Once we have the points, greedy strategies become available. They might not be optimal, but maybe they're enough for your purposes.

I've asked about recovering the embedding as a separate question.

Random Greedy

Until we have fewer than three not-disqualified points, arbitrarily pick three of them, yield the plane going through them, and mark all points on the plane as disqualified.

Take the remaining not-disqualified points (if any), pair them with some arbitrary disqualified points, and yield the plane going through them.

The planes we yielded covered all of the points. The number of planes we yielded is at most $\frac{n}{3}$, and each requires scanning through the remaining points, so this algorithm takes $O(n^2)$ time (faster than computing a determinant).

If the number of planes $k \ll n$, then we have reasonably good odds of hitting one of the large planes. I'm not sure what the expected running time is, but I would wild-guess it at $O(n \, k^3 \log k)$. (That's based on the coupon collector problem implying we need $\approx k \log k$ hits to collect $k$ planes, and that the odds of a hit are $\approx (1/k)^2$ so the expected time between hits is $\approx k^2$).

Prioritized Greedy

Another thing we can do, if we can solve for the points, is iterate over all triplets and count how many points are on that plane. Then we repeatedly yield the plane covering the most points, until no points are left.

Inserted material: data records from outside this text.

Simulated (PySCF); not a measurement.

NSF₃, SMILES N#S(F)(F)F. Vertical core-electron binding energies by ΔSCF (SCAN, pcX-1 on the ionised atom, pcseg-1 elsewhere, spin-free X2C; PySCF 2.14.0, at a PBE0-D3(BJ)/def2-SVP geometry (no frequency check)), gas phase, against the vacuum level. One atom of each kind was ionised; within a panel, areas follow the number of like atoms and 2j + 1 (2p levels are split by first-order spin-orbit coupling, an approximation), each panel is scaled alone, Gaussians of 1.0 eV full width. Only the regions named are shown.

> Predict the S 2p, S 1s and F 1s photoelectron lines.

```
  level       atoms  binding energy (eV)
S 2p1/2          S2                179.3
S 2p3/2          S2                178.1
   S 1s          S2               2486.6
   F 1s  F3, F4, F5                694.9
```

If we don't account for disqualified points when choosing the next plane, then this takes $O(n^3 \log t)$ time where $t$ is the number of planes we return. If we do re-prioritize, then I think it can still be done in $O(n^3 \log t)$ (the number of disqualified points on other planes can only change by 2 so it might be possible to rebalance in some clever way).

This approach should do better, but again I don't think it's guaranteed to have $t=k$. We can probably arrange the points so that taking the plane covering most of them sends us down the wrong path.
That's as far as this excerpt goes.